Thursday, December 13, 2007

Sweet crude

The engineers say there are at least 115 billion barrels of oil in Iraq. There could be more, maybe twice as much, and most of it is light and sweet. What a contrast to the sulphur heavy oils for which the Chinese are scrabbling about to power the current great leap (see Trucks Power China’s Economy, at a Suffocating Cost).
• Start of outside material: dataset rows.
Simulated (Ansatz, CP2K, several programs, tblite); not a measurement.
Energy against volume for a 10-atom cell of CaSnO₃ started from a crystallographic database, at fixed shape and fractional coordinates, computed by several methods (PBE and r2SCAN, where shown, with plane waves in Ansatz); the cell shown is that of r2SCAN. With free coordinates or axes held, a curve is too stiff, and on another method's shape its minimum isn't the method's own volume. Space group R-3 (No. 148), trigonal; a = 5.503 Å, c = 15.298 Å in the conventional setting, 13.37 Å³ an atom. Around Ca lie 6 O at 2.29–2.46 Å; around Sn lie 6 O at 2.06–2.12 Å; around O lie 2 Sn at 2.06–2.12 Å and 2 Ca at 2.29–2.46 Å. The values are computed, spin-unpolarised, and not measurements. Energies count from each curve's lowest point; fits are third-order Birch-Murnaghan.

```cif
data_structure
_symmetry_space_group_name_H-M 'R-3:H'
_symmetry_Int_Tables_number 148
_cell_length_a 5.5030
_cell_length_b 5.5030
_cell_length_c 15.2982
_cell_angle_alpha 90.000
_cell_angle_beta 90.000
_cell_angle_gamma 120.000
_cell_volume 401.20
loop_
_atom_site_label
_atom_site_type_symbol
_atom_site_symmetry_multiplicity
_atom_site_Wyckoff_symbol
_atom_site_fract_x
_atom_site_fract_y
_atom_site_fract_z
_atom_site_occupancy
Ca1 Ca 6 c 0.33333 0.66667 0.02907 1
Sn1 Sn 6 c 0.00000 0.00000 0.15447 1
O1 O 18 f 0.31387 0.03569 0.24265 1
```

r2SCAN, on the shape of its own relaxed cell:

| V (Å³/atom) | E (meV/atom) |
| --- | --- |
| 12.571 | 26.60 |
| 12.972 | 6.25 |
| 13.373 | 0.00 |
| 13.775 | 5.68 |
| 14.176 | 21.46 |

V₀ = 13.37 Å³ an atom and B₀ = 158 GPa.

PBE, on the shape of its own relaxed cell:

In The Black Box – Inside Iraq’s oil machine, Luke Mitchell writes:
Drivers seldom think about how engines work, just as they seldom think about where they get their power. The foot goes down and the car goes forward. Easy. Indeed, discussion the source of our power has become more taboo than discussing the source of our meat, likely for similar reasons. We say that oil is a commodity. That it could be from anywhere. That it is more appropriately understood as a number on a screen, as an idea. We have allowed ourselves to believe that Iraq is not a nation-sized infrastructure with intricate workings – indeed with many leaky pipes – but a kind of philospher’s stone, as if through our engineering prowess we had found a way to defy the laws of physics as easily as we defy the laws of war, as if we really could flatten the world with a wish or melt all that is solid into the air. This is obviously not true, and it is dangerous fantasy. The mechanism may become increasingly complex, indeed the accelerating system may blur into invisibility, but every system must be understood before it can be controlled.
Mitchell's piece is high on my list of recommendations to anyone for December reading.